ROANOKE TIMES

                         Roanoke Times
                 Copyright (c) 1995, Landmark Communications, Inc.

DATE: FRIDAY, January 28, 1994                   TAG: 9401280039
SECTION: EXTRA                    PAGE: 1   EDITION: METRO 
SOURCE: By JACK MATHEWS NEWSDAY
DATELINE:                                 LENGTH: Medium


CRYSTAL'S OUT, BUT WHO'S IN FOR THE OSCARS?

Though it was only recently announced that Billy Crystal would not be returning for a fifth year as host of the Academy Awards telecast, Hollywood insiders say the producers of the show have been searching for his replacement for more than a month and they have already been turned down by such personable luminaries as Bette Midler, Steve Martin, Whoopi Goldberg and host emeritus Johnny Carson.

Gilbert Cates, who began producing the show the first year Crystal appeared, would not comment on his search for a new host, but just two years ago, he had the perfect candidate all set and ready to step in if Crystal, bedridden with the flu, had been unable to make it to the stage.

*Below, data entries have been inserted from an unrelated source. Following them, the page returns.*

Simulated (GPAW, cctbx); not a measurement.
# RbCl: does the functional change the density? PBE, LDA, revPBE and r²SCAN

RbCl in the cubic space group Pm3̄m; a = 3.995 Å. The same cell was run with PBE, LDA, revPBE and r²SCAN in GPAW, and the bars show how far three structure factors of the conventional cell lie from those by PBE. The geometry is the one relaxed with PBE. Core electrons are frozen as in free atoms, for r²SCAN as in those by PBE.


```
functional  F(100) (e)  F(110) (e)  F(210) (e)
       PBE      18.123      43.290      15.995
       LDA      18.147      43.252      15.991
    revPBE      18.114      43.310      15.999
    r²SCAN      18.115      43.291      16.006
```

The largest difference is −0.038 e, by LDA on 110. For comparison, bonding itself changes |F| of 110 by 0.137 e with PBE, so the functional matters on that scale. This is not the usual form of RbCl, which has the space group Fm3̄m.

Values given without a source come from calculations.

Three days before that 1992 telecast, Cates called Tom Hanks and asked him if he would sub for Crystal if he was needed. And Hanks, to the producer's great relief, agreed.

Now that Crystal has taken himself out, citing a bad case of hostitus (he's also emceed three Grammys and six "Comic Relief" events), Cates should consider redialing Hanks' number and offering him the job, with two months' notice (the show is March 21). The producer's instincts were right about Hanks as host; he has charm, dignity, wit, intelligence and, it's worth mentioning, he's a movie star!

You would rather have Howard Stern?

Robin Williams would also make a great host. He's an actor, he's funny, and everyone loves him. He has also been up there before, sharing the host duties. But Academy sources think he's a bit too unpredictable for a 3 1/2-hour solo on live television.

If they could get Williams, they would be fools not to turn him loose and take their chances. The Academy Awards shows we remember with the greatest fondness are those that almost got away, and attempts to make it comfortable for network executives have nearly ruined it for everyone else.

Hanks has apparently not been approached, either, on the reasoning that it would be inappropriate for someone nominated for an Oscar, as he is certain to be for his performance in "Philadelphia," to double as host. That could be working against Williams, as well, though the odds on his receiving a nomination for "Mrs. Doubtfire" are much longer.

In any event, the Academy routinely has presenters on the show who are also nominees, and other awards shows have survived such scandals.

If not Hanks or Williams, who? Because Carson had such a successful run as Oscar host, people are throwing out the names of TV talk-show hosts Jay Leno, David Letterman and Arsenio Hall. Even Regis Philbin, like the flea who tried to seduce an elephant, has volunteered for the job from the pulpit of his own morning TV show. Weirdly, Chevy Chase, the 1987 Oscar emcee, seems to have been disqualified for having bombed as a TV talk show host himself.

The Academy of Motion Pictures Arts and Sciences ought to remind itself occasionally that though the Oscar show is a television event, the subject is movies. The host doesn't have to be a professional wisecracker. Lionel Barrymore did it in 1932. Send Jack Nicholson or Barbra Streisand up there. Hollywood is in even worse shape than we thought if it can't find a genial host among its own members.